Cows and Horses and Wives, Oh My . . .
As many of you know, Blaine is a triathlete. That doesn't keep me from wanting/trying to swim, bike, run and hike with him. As long as we are swimming laps, running on a track or even recently roller-skating, it's all good. He is a captive audience. Any sport that he can pull away from me, like hiking or biking . . . not so good. While still in Tahoe we headed out for a six mile round trip hike to Ellis Peak. No biggie, right? Wrong. We didn't get to the trailhead until 4pm so immediately we are racing against sunset and immediately it is straight uphill and through the snow. Blaine was pushing me hard to go faster and even run when there was flat ground. I couldn’t even be grateful for the descents because I knew I would have to climb them on the way back. This hike tested our marriage. At one point I reminded him that I wasn't a cow and he couldn't herd me up the mountain. At another point I threatened not to ever go hiking with him again. (Not sure if he heard that because I hissed it under my breath). I would see him stop up ahead, take an unrushed drink of water, view the scenery, take a leak, take a pic or two and I would think “awesome, a break” but as soon as I got within 20 feet of him he would take off again. Then he would say, “just because you catch up to me, doesn’t mean you can slow down.” At THAT point his life was in danger. Had there been a cliff close by . . . I’m just saying . . .
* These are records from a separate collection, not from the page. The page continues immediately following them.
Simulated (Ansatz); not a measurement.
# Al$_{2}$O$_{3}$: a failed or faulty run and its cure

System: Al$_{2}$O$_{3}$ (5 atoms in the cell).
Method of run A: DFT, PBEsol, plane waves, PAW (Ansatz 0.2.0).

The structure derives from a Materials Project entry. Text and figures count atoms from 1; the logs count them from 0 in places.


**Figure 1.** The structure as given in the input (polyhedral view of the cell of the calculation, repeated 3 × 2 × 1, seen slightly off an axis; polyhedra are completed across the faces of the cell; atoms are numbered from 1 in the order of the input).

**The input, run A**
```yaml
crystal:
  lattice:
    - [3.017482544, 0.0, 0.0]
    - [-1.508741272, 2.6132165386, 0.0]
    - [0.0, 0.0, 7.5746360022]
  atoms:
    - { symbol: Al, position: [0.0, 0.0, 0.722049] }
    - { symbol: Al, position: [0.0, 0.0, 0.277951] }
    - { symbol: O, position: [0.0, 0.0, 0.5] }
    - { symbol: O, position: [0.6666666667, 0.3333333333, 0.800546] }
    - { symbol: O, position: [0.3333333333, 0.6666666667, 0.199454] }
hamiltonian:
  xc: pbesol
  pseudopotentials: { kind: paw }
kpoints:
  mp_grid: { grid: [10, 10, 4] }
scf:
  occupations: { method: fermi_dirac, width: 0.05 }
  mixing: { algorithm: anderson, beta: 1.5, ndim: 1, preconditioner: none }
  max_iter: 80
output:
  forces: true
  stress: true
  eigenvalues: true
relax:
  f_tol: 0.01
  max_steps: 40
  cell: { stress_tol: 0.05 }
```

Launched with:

Of course my brain knew (from my college psychology classes) that his demeanor was due to his fear of not getting us both to the top and back out before darkness set in. But still, he almost died that day and it wasn’t from a bear eating him or tripping on a tree root in the dark and cracking his head. Toward the end of the hike I broke down and asked the most dreaded question . . . “how much farther is it?” Blaine replied, “10 minutes, but I need it to be 7”. As it was, I didn’t get to see a single view or take a single pic and we didn’t make it out before dark. My phone was dead and Blaine was using his flashlight to get us out.
Fast forward to yesterday. Same kind of pushing me but this time we are on a bike ride in Hanford, CA. Blaine had to ride 30 miles, we both know I can ride 30 miles but not as fast as he wants to ride them. So we head out, I figure I’ll just ride the same 10 mile loop close to Alicyn’s house that I rode last time I was in town. I can do it once or twice or three times depending on how it’s going. But Blaine had other ideas. So I go dupe de do’ing along behind him at a whopping 16/17 mile an hour pace (into the wind and uphill, of course). I figure I can draft and it was fairly easy to keep up but like I said, Blaine had other ideas. He likes to either push me or he is trying to teach me that I can’t hang or he’s wanting so bad for me to be able to hang . . . I can’t really say for sure, but he moves to the left and points to his right, signaling me to come up along side of him. This means, no drafting for Shelia. I’m thinking in my head, because I can’t speak out loud at this pace, if he’s trying to see how long I can maintain this pace . . . we’ve reached it. Five miles, that’s it. Then at one point I ask the 2nd most dreaded question, “I thought you were going to pull away?” He replied, “Let’s go”. Eventually I fell back behind him. He holds out an apple in his right hand, a signal that I’m suppose to ride up beside him and take it from him and eat it. Only he doesn’t slow down so I have to try and speed up. I’m head down, low on my handlebars, peddling as fast as my little legs will carry me, not making any headway and he is just up ahead, holding out that damn apple and I yell at him, “I’m not a freaking horse, Blaine. You’re holding out that apple like it’s a carrot on a string. SLOW DOWN!!!” Then once I got the apple, I now have only one hand on the handlebars and of course I slow down, while up ahead Blaine decides to cut through a long line of cars waiting for the red light and then back through them again and across the intersection. The apple didn’t make it.
Disclaimer: No husbands were injured in the making of these stories but if he doesn’t quit confusing me with farm animals I can’t make any promises about his future.